The government’s cash injection is designed to “maximise investor confidence” in the project while French state-owned power company and nuclear operator EDF works towards setting out a funding plan which satisfies investors and ministers.
In return the government will have rights to an equity stake in the development company behind the project and over the land on which EDF plans to build it. If EDF is able to secure enough investor backing to make a final investment decision on Sizewell it would reimburse the government with a stake in the project or in cash.
“The funding commitment from business and energy secretary Kwasi Kwarteng will be used to continue the development of the project which will aim to attract further financing from private investors and, subject to value for money and relevant approvals, the UK government,” the Department for Business, Energy and Industrial Strategy said in a statement.
The department said the two EPR nuclear plants planned for Sizewell C would produce 3.2 GW of electricity powering the equivalent of around six million homes, and providing increased longer-term energy resilience. “Nuclear power has a key role to play as we work to strengthen Britain’s energy security and reduce our exposure to volatile global gas prices,” it said.
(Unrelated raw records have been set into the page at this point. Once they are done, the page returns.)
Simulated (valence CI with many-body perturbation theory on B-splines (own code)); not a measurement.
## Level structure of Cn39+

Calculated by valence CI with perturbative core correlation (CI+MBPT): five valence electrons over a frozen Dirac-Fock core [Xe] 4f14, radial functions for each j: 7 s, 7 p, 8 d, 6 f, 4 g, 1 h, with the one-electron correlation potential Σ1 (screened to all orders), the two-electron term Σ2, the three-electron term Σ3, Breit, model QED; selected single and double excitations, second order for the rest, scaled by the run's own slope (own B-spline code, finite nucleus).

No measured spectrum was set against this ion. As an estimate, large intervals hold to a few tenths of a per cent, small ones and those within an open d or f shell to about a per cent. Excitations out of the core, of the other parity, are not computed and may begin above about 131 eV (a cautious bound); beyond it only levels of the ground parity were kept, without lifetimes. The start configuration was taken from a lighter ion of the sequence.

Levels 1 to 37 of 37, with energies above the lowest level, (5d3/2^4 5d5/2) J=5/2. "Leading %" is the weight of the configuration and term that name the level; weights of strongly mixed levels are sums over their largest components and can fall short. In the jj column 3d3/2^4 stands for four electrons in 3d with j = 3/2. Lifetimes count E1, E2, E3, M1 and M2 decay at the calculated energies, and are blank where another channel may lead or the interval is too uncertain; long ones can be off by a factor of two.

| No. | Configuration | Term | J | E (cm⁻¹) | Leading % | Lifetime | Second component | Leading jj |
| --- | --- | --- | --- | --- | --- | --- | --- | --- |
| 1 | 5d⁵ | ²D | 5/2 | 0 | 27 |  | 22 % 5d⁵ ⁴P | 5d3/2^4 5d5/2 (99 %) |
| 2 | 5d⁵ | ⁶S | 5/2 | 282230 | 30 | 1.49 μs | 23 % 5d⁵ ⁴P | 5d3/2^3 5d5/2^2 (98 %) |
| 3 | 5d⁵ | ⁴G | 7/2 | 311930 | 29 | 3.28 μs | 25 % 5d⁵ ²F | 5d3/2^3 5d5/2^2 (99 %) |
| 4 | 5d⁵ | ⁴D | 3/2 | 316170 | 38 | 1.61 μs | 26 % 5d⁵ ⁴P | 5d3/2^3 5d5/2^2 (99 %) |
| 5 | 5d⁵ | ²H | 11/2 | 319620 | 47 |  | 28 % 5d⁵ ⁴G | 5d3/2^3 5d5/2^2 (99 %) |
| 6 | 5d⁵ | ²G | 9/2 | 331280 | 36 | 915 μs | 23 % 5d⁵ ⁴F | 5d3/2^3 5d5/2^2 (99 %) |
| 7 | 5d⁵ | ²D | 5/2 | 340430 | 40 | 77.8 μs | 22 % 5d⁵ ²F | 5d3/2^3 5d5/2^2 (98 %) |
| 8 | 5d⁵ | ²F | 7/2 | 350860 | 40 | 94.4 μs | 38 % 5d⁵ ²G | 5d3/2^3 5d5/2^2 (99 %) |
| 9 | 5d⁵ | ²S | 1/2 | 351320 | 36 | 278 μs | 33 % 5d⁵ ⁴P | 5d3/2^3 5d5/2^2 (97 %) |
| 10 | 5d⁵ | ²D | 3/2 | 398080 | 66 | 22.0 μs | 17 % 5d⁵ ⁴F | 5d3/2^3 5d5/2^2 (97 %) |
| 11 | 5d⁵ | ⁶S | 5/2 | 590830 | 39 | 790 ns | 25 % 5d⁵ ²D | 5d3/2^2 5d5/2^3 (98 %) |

Mr Kwarteng said the government’s funding would add support to the development of Sizewell C “during this important phase of negotiations as we seek to maximise investor confidence in this nationally significant project”.
“In light of high global gas prices, we need to ensure Britain’s future energy supply is bolstered by reliable, affordable, low carbon power that is generated in this country,” he said. “New nuclear is not only an important part of our plans to ensure greater energy independence, but to create high-quality jobs and drive economic growth.”
The UK government resumed talks with EDF over the nuclear project in late 2020, focusing on whether the company could prove it had learned lessons from its Hinkley Point C nuclear project in Somerset, and that a successor plant would offer the public value for money.
EDF has since embarked on a hunt for investors to help to drive down the cost for bill-payers. It is understood that EDF and the government also hope to secure enough new investment to replace Chinese state-controlled CGN, which has a 20% stake in the critical national infrastructure project. Reports have said the government is looking to push out CGN because of concerns over security.
Prime minister Boris Johnson said recently that he is against “undue influence by potentially adversarial countries” in national infrastructure such as Sizewell C, but does not want to exclude all Chinese investment from the country.
The latest support has emerged months after the government put forward legislation to create a new funding regulated asset base (RAB) model to help the project attract investment at a lower cost than the Hinkley Point C project.
The RAB model will see will see households paying an upfront levy through their bills to help lower overall costs. Press reports in the UK have put this at between £10 and £15 a year on the average energy bill for 35 years.
These payments from the start of construction will avoid the build-up of interest on loans that would otherwise lead to higher costs to consumers in the future.
In October, the government announced funding of £1.7bn in Sizewell C as it pushes to replace the country’s aging reactor fleet.
Most of the UK’s existing fleet of 11 reactors, which supply about 15% of the country’s electricity, are being retired this decade, with the last one due to close in 2035. Earlier this month, Hunterston B-2 in Scotland became the latest to be permanently shut down. Hunterston B-1 was shut down in November 2021.
EDF is building Hinkley Point C in Somerset, the only new nuclear plant in the UK. Three projects – Wylfa, Moorside and Oldbury – have either been cancelled or shelved, largely because of financing problems, while Bradwell remains in the early technical stages.